[ Golden Gater Online - December 11, 1997 ]
This is for all you about to slip the surly bonds of SF State, on your way to better things.Many of you will graduate this semester. Consider this your commencement address.
There was an e-mail that was circulated earlier this year, purported to be written by Kurt Vonnegut. It was passed off as a commencement address he had given at the Massachusetts Institute of Technology.
In it, the author urged students to do a number of things, all of which would make the heart of any student with a liberal arts education twinge.
The e-mail suggested that students "keep their old love letters," "don't waste time on jealousy," and "dance, even if you have nowhere to do it but your living room."
It also told graduates to "enjoy your body. Use it every way you can. Don't be afraid of it or what other people think of it. It's the greatest instrument you'll ever own."
It was a wonderful e-mail, full of wistful nostalgia and phrases designed to, well, make you smile.
But it was all a fraud.
The text was actually written by a Chicago newspaper columnist and was never given as a commencement address.
Nor should it have been. The noble ideas spelled out in the column -- "enjoy the power and beauty of your youth," "friends come and go, but with a precious few you should hold on," and "respect your elders" -- are from the same feel-good breed of ideas that universities have been feeding students for years.
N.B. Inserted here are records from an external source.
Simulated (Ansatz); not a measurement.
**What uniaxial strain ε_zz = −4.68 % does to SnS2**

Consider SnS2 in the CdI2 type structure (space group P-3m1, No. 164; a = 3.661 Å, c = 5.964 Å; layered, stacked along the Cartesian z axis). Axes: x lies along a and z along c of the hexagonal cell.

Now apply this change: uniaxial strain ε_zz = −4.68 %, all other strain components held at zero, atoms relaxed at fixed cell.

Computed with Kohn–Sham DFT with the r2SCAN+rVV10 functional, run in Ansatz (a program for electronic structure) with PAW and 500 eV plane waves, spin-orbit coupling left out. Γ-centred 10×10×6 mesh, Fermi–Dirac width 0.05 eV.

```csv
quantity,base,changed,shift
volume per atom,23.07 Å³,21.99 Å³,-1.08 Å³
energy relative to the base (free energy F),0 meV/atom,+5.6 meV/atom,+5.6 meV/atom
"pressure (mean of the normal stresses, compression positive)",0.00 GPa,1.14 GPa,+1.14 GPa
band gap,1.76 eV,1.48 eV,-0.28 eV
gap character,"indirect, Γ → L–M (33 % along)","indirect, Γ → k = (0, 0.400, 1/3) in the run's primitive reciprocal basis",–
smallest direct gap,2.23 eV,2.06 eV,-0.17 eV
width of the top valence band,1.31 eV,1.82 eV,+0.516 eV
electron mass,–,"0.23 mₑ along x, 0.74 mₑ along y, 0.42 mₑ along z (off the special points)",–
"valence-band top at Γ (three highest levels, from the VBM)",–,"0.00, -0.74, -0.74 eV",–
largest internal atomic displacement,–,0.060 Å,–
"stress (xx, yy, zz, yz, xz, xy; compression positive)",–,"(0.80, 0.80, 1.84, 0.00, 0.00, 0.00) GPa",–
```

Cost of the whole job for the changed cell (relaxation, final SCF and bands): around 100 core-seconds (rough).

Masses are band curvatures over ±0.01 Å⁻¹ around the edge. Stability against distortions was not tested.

And it's all a bunch of crap.
To those about to enter the real world, let it be known that love, beauty and respect will get you nowhere. You are about to enter a marketplace of people, where you are on the bottom rung of the ladder. Lying, cheating and stealing are likely to get you much farther than peace, love and understanding.
Count on throwing out 95 percent of the knowledge you paid for in college. The real world is judo in the clinches (to borrow a phrase), and crafty resourcefulness at times like this will do better for you than a diploma.
So here is the advice: Don't respect anybody. Don't take no for an answer. Don't play fair. And don't be afraid to throw an elbow or two.
Maybe that will get you where you want to go.